Raising civil liberty concerns, group members this week said the draft ordinance specifically targets students in off-campus housing, attempting to “micromanage” and “potentially ruin” their lives by requiring inspections of rental units without the consent of tenants or their landlords.

Not true, city officials countered.

They say the group, Delaware Campaign for Liberty, was reacting to an outdated, early draft of the ordinance, which “inadvertently” stated that rental tenants “shall provide access” to their homes for health-and-safety inspections.

The clause mistakenly was included and since has been deleted from the proposal, said Maureen Feeney Roser, director of the city department overseeing code enforcement.

“It should have been taken out earlier – that was my fault,” Feeney Roser said in an interview.

In an email exchange with Eric R. Boye, state coordinator for the Delaware Campaign for Liberty, she explained the mistake and clarified that interiors of rental units would be inspected only if the tenant or “person in possession of the property” (meaning the landlord, if the unit was unoccupied) grants permission.

“Tenants have the right to refuse consent, and they will suffer no penalty if they exercise this right,” Feeney Roser wrote.

Her reassurance didn’t satisfy Boye, who replied to say two points of objection remained in the bill: A clause authorizing city code officials to ask that a judge issue an administrative search warrant if a tenant refuses entry; and an increase in code-violation fines from a maximum $500 to a maximum $750, upon conviction.

Inspections “should be handled on an ‘as requested’ basis, either on the part of the landlord or the tenant,” Boye wrote. “However, as I go through this bill … the whole ordinance is full of discrimination and privacy- and property-rights violations.”

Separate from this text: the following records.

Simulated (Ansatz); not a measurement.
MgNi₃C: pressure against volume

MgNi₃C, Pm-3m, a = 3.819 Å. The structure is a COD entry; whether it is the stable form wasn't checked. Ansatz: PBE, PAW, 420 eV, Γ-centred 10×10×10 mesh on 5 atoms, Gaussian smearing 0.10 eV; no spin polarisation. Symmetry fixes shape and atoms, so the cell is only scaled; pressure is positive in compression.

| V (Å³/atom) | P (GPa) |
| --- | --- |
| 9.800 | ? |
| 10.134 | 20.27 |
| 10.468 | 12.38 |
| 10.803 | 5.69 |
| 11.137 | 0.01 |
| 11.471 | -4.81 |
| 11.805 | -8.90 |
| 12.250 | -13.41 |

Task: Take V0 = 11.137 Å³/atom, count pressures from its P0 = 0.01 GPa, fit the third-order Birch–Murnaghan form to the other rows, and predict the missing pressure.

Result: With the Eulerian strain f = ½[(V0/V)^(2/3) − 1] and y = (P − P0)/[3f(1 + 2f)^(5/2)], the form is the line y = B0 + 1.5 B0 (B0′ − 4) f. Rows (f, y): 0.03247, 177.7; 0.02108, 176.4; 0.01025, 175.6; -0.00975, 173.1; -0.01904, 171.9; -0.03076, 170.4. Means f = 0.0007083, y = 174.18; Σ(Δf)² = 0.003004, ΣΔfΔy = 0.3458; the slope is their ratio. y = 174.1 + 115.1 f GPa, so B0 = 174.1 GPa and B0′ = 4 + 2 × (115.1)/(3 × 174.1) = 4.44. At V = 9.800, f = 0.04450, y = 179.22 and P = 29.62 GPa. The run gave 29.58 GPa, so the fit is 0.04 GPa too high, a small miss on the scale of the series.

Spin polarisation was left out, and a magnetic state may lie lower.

more at link: http://www.delawareonline.com/article/20120922/NEWS/309220030/Newark-downplays-group-s-concerns-over-rental-inspections?odyssey=tab%7Ctopnews%7Ctext%7CHome

acptulsa
09-22-2012, 10:29 AM
Step one: No landlord in his right mind lets these jokers in and risks a $750 dollar fine, and no tenant in his right mind lets them in and risks having whatever 'contraband' may be around being discovered.

Step two: The town uses the fact that this law exists as an excuse to go running to the judge and get a passel of search warrants.

Step three: No tenant in town has any privacy any more, and the provision in the Bill of Rights against unreasonable search and seizure has no meaning in this town any more.

John of Des Moines
09-22-2012, 10:29 PM
Not that I agree with the Supreme Court but here's Camara v. Municipal Court - 387 U.S. 523 (1967) (http://supreme.justia.com/cases/federal/us/387/523/case.html).

In the decision 1) the renter has the right to demand a search warrant; 2) the city can't levy a penalty for demanding a warrant; 3) the renter can still refuse entry.